# How to help Simplify with conjugates without using ComplexExpand

I have a seemingly simple simplification involving conjugates:

$Assumptions = Element[{a}, Reals]; FullSimplify[ x E^(I a) + Conjugate[x] E^(-I a)]  which merely outputs this, E^(-I a) (E^(2 I a) x + Conjugate[x])  I would have expected the expression above to simplify to 2 Re[x E^(I a)]  In order to use ComplexExpand, one needs to explicitly convert every cplx variable into either Cartesian or polar form, which causes quite some extra labour: expr = x E^(I a) + Conjugate[x] E^(-I a); repToCart = {x -> xRE + I xIM}; repToCplx = {xRE -> Re[x], xIM -> Im[x]};$Assumptions = Element[{a, xRE, xIM}, Reals];
Output = FullSimplify[expr /. repToCart] /. repToCplx


outputs this:

2 Cos[a] Re[x] - 2 Im[x] Sin[a]


This is indeed the same as this:

2 Re[x E^(I a)]


But it is

1. More complicated
2. Required quite some extra steps

Any tips on how to speed up the workflow here would be greatly appreciated :)

• You can get the second expression with ComplexExpand[x E^(I a) + Conjugate[x] E^(-I a), {x}, TargetFunctions -> {Re, Im}]. Commented Nov 28, 2020 at 9:09
• Thanks a lot, I was not aware of this wonderful shortcut ! This helps a lot. I would even have marked this comment as an accepted answer if it were an answer. Commented Nov 28, 2020 at 12:50
• Go ahead and post an answer yourself then. Commented Nov 28, 2020 at 13:32

I cannot understand, why not to use ComplexExpand]. However, if not, try this:

expr = x E^(I a) + Conjugate[x] E^(-I a) /. x -> z + I*t;

Simplify[expr // ExpToTrig, {a, z, t} \[Element] Reals] /. {z ->
Re[x], t -> Im[x]}

(*   2 Cos[a] Re[x] - 2 Im[x] Sin[a] *)


Have fun!

Following up to the comment of b.gates.you.know.what, I think that is the most useful answer.

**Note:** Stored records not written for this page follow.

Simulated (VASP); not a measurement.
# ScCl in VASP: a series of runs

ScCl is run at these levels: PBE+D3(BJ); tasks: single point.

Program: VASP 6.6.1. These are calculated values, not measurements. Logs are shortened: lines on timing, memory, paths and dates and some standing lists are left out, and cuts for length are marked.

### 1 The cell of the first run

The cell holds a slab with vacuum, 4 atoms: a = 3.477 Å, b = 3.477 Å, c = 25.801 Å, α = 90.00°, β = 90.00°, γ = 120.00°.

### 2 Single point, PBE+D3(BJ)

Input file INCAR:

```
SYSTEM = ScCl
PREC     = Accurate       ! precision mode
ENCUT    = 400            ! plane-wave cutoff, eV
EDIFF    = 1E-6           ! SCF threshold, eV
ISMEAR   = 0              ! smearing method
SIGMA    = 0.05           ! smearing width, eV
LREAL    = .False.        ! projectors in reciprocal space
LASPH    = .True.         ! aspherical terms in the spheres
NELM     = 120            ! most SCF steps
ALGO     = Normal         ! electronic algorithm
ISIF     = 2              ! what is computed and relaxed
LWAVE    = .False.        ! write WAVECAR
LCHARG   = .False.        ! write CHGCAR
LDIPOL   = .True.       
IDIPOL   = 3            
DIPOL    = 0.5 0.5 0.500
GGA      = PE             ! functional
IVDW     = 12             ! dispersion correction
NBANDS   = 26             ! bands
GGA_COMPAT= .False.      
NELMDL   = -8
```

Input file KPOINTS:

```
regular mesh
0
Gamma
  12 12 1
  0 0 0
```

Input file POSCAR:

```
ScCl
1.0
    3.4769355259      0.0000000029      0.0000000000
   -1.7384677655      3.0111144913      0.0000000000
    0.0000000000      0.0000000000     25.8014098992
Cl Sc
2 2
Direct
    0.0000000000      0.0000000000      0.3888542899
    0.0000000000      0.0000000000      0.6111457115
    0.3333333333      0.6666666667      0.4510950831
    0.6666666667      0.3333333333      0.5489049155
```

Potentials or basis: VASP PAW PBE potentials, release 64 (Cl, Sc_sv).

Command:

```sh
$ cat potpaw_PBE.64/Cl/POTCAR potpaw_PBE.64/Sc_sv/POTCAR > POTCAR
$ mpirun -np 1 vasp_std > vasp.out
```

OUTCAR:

ComplexExpand[x E^(I a) + Conjugate[x] E^(-I a), {x},   TargetFunctions -> {Re, Im}]


This approach spares the user to write replacement rules back and forth. The answer from Alexei Boulbitch is also useful, but not much different than the replacement rules I mentioned in my post.

Thanks to all. Massimo